PARIS, Feb 3 — In cities the world over, men (and, to a lesser extent, women) who urinate in the street — al fresco — are a scourge of urban life, costing millions of dollars for cleaning and the repair of damage to public infrastructure. And, oh, the stench.
Paris has a new weapon against what the French call “les pipis sauvages” or “wild peeing”: A sleek and eco-friendly public toilet. Befitting the country of Matisse, the urinal looks more like a modernist flower box than a receptacle for human waste.
You can even grow flowers in its compost.
The Parisian innovation was spurred by a problem of public urination so endemic that City Hall recently proposed dispatching a nearly 2,000-strong “incivility brigade” of truncheon-wielding officers to try to prevent bad behaviour, which also includes leaving dog waste on the street and littering cigarette butts. Fines for public urination are steep — about US$75 (RM332).
Even that was not deterrent enough, officials say. A small brigade of sanitation workers still has to scrub about 1,800 square miles of sidewalk each day. And dozens of surfaces are splattered by urine, according to City Hall.
Enter the boxy Uritrottoir — a combination of the French words for “urinal” and “pavement” — which has grabbed headlines and has been lauded as a “friend of flowers” by Le Figaro, the French newspaper, because it produces compost that can be used for fertiliser. Designed by Faltazi, a Nantes-based industrial design firm, its top section also doubles as an attractive flower or plant holder.
The Uritrottoir, which has graffiti-proof paint and does not use water, works by storing urine on a bed of dry straw, sawdust or wood chips. Monitored remotely by a “urine attendant” who can see on a computer when the toilet is full, the urine and straw is carted away to the outskirts of Paris, where it is turned into compost that can later be used in public gardens or parks.
Fabien Esculier, an engineer who is known in the French media as “Monsieur Pipi” because of his expertise on the subject, said the Uritrottoir was more eco-friendly than the dozens of existing public toilets which dot the capital and are connected to the public sewage system.
“Its greatest virtue is that it doesn’t use water, and produces compost that can be used for public gardens and parks,” he said.
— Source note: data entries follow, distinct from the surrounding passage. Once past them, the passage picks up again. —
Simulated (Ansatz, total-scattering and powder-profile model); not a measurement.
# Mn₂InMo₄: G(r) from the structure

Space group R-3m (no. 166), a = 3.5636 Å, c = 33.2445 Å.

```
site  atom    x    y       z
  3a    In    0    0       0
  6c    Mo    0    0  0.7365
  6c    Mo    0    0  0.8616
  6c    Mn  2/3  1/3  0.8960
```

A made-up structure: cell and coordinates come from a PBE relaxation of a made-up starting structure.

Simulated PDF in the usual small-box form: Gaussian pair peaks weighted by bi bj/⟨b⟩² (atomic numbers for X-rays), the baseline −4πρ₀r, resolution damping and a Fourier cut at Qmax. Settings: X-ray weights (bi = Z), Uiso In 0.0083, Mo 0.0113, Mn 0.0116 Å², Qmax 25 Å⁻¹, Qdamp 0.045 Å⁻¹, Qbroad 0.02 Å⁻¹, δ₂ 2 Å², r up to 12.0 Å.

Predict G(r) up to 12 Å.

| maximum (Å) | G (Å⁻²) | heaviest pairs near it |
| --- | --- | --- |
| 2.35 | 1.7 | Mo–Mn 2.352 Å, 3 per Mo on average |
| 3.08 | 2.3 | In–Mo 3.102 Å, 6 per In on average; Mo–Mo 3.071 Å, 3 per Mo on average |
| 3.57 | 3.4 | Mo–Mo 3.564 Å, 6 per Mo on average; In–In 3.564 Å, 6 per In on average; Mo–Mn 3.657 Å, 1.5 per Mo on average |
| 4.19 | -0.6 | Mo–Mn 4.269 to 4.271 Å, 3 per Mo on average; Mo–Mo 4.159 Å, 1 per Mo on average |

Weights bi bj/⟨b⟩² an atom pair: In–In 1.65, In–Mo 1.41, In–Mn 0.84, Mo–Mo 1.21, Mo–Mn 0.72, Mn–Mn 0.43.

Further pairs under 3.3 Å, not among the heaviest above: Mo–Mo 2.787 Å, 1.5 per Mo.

Paris’ Gare de Lyon, a railway station that has become ground zero in the capital’s war against public urination, has ordered two of the toilets, which were installed Tuesday outside the station, and the SNCF, France’s state-owned national railway, says it plans to roll out more across the capital if the Uritrottoir is a success.
“I am optimistic it will work,” said Maxime Bourette, the SNFC maintenance official who ordered the toilets for the railway. “Everyone is tired of the mess.”
He said it remained to be seen whether the toilets were cost effective — he said the SNCF paid about US$9,730 for two, while it would cost about US$865 a month to pay a sanitation worker to clean the toilets and take away the waste.
A designer of the Uritrottoir, Laurent Lebot, 45, an industrial engineer who has also invented an eco-friendly vacuum cleaner, said Nantes, in western France, had ordered three for the spring. He had also had inquiries from local councils in Cannes, France; Lausanne, Switzerland; London; and Saarbrucken, Germany. A large model can handle the outflow of 600 people; a smaller model absorbs 300 trips to the toilet.
“Public urination is a huge problem in France,” Lebot said. “Beyond the terrible smell, urine degrades lamp posts and telephone poles, damages cars, pollutes the Seine and undermines everyday life of a city. Cleaning up wastes water, and detergents are damaging for the environment.”
France is far from alone in combating public urination. In San Francisco, a street lamp whose base was damaged by urine recently collapsed, almost injuring a driver. The city has since installed public urinals adorned by plants.
New York has also long suffered from drunken urinating revellers, but the City Council recently downgraded the offense, along with littering and excessive noise, as part of its effort to divert minor offenders from its overstretched court system. Nevertheless, offenders face a fine of US$350 to US$450 if they commit a third offense within a year.
In Chester, northwest England, the local government has clamped down on public urination amid concerns it was damaging the city’s medieval covered walkways.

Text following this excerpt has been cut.